In a comment on my post Top Secret Tips For Winning Game Shows, Marelisa the abundance queen reminded me of the Monty Hall paradox, which deserves a post of its own.
This problem became famous in 1990 when Marilyn vos Savant wrote about it in Parade magazine. This is how she stated it:
“Suppose you’re on a game show, and you’re given the choice of three doors: Behind one door is a car; behind the others, goats. You pick a door, say No. 1, and the host, who knows what’s behind the doors, opens another door, say No. 3, which has a goat. He then says to you, ‘Do you want to pick door No. 2?’ Is it to your advantage to switch your choice?”
She said that you should switch, because switching will give you a 2/3 chance of winning the car, compared to 1/3 if you stick with door #1.
Not exactly intuitive, is it?
She received more than 10,000 letters from people (including 1,000 Ph.D.s) saying that she was wrong (and presumably saying the odds were 50/50 either way). She also got a letter from me, saying something different (we’ll come back to this).
Russian roulette
Here’s another way of looking at it. Let’s say you’re playing Russian roulette with one other person, using a gun with 6 chambers and 1 bullet. You spin the cylinder and you’re about to pull the trigger to fire chamber #1, which has a 1/6 chance of having a bullet.
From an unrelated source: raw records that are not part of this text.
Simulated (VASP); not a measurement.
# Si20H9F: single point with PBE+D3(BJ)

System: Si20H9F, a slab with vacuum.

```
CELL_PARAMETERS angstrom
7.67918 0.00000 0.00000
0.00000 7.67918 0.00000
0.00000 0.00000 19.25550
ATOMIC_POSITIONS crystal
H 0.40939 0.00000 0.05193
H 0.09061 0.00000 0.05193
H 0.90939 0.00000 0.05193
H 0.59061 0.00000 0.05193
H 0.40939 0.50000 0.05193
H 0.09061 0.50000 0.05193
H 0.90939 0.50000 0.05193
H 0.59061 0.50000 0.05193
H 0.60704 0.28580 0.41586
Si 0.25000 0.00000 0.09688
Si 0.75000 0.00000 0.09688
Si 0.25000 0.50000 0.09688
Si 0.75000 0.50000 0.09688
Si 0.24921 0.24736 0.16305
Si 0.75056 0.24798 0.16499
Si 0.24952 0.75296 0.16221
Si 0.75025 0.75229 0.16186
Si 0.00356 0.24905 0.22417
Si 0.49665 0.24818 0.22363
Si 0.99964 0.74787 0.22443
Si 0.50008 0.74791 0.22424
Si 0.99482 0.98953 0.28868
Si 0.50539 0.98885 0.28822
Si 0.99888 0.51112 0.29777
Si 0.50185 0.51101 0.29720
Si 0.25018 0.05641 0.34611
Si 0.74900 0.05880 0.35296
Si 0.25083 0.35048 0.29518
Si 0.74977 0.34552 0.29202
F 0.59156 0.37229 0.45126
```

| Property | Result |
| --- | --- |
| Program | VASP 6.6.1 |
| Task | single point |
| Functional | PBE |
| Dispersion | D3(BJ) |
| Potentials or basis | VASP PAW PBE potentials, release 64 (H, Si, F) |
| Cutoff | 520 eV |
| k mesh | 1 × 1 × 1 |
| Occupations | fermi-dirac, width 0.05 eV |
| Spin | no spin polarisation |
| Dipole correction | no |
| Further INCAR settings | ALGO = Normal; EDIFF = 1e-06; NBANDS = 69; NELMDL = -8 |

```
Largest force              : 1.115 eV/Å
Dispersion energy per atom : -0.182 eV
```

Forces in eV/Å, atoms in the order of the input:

But before you do, the other guy asks for the gun, saying he’ll fire four of the other chambers first. So he takes the gun and pulls the trigger 4 times, firing cylinders #2, #3, #4, and #5. Luckily for him, they were all blanks. He gives the gun back to you, and asks if you want to stick with your original cylinder #1, or switch to cylinder #6.
Because he didn’t know where the bullet was, it doesn’t matter if you switch. It’s a 50/50 chance either way.
But let’s back up and try something else. You’re about to fire chamber #1 when the other guy asks for the gun, saying he’ll fire four of the other chambers first. He takes the gun, but this time, he swings out the cylinder to see where the bullet is. Then he fires chambers #2 and #3, skips chamber #4, and fires chambers #5 and #6, all of which are blanks. He then asks if you want to stick with cylinder #1, or switch to cylinder #4.
Does it matter if you switch now? You bet! He skipped chamber #4 for a reason. And if the bullet was in any of the other chambers, you can bet that he would have skipped those instead. There’s a 1/6 chance that the bullet was in chamber #1 and he just skipped a random chamber to mess with you. But there’s a 5/6 chance that the bullet was not in chamber #1, and he specifically fired all the remaining blank chambers, leaving just the bullet.
Just like you should stick with chamber #1 to avoid the bullet, you should switch to another door to win the car.
The real answer
However, one of the reasons there was so much debate about this problem is that it’s ambiguous, and that’s what I said when I wrote to her. We just don’t know enough about the host’s reasoning for picking the door to open. For example:
- If the host had decided that he was going to open door #3 no matter what, and it just happened to be a goat, your odds are 50/50 with either door.
- If the host wanted to be nice and only offer you the chance to switch if your original choice was wrong, and only open a door containing a goat, you’d have a 100% chance of winning by switching.
- If the host wanted to be a jerk and only offer you the chance to switch if your original choice was right, you’d have a 100% chance of losing by switching.
To spell out Marilyn’s assumptions, the problem would read like this:
“Suppose you’re on a game show, and you’re given the choice of three doors: Behind one door is a car; behind the others, goats. The host, who knows what’s behind the doors, has decided in advance that after you pick a door, he’ll open another door and give you the choice of switching to the remaining door. He’ll decide which door to open using this logic: if you pick the door with the car, he’ll open another door at random; if you pick a door with a goat, he’ll open the other door with a goat.
You pick door No. 1, and the host opens door No. 3, revealing a goat. He then says to you, ‘Do you want to pick door No. 2?’ Furthermore, he explains his logic in choosing to open door No. 3, and you know he’s telling the truth. Is it to your advantage to switch your choice?”
It kind of ruins the fun to spell out everything like that, but you can’t talk about who’s right and who’s wrong if the problem is ambiguous! When the problem is stated this way, the answer is that you should switch, because door #2 has a 2/3 chance of having the car. The way Marilyn stated it, it’s too ambiguous to answer unless you make some assumptions.
BTW, did you assume that the car is better than a goat? In a 1999 auction, someone paid $80,000 for a full-blood adult South African Boer goat. So maybe you shouldn’t switch after all!